Leader Election for Distributed Workloads in Kubernetes13 min read

Introduction

The Challenge

Using Kubernetes, running application workloads resiliently and reliably is easy, if the workload is stateless. Let’s think of a file format converter micro service or a simple web app serving static content to users. It becomes more complicated if the individual instances of your distributed application need to share a common state.

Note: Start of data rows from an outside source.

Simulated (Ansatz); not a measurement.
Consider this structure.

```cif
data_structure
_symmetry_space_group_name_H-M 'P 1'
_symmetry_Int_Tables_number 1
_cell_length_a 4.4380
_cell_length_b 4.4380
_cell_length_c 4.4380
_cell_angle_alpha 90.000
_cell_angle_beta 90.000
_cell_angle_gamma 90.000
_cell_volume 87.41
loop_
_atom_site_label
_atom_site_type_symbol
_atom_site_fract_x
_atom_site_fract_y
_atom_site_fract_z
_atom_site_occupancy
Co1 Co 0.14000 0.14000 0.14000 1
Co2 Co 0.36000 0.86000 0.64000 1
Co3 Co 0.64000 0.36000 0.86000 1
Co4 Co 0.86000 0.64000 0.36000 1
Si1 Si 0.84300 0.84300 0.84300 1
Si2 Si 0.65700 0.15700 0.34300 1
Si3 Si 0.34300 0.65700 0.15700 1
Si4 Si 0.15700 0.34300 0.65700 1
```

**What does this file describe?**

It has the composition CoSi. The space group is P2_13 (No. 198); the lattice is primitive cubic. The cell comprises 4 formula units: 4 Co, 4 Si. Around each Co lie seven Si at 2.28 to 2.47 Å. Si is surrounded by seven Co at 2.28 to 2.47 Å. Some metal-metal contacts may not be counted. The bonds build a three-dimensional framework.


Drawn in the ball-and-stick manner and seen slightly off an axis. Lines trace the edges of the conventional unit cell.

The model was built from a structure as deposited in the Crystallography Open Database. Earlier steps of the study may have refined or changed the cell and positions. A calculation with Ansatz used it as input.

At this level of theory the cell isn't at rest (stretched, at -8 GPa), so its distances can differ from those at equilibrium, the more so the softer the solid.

Such a common state could be for example an agreement between all application instances about whom of the instances is acting as the leading instance of the application cluster. Some example scenarios in which distributed apps need to agree on a single leader are:

  • Task Allocation: All members of the app cluster work on different pieces of a bigger task in order to parallelize work. This could be an analytics application generating reports or a use case in which a large amounts of files needs to be scanned for security vulnerabilities.
  • Exclusive Processing: There are actions which could cause inconsistencies or inefficiencies if they are executed by all of the cluster members instead of only one. Examples would be sending a notifcation to end users or triggering a costly API call.
  • Data Replication: A single instance needs to act as a single-point-of-truth to keep track of data being synchronized between multiple data stores. A typical example would be replication of data in a database cluster.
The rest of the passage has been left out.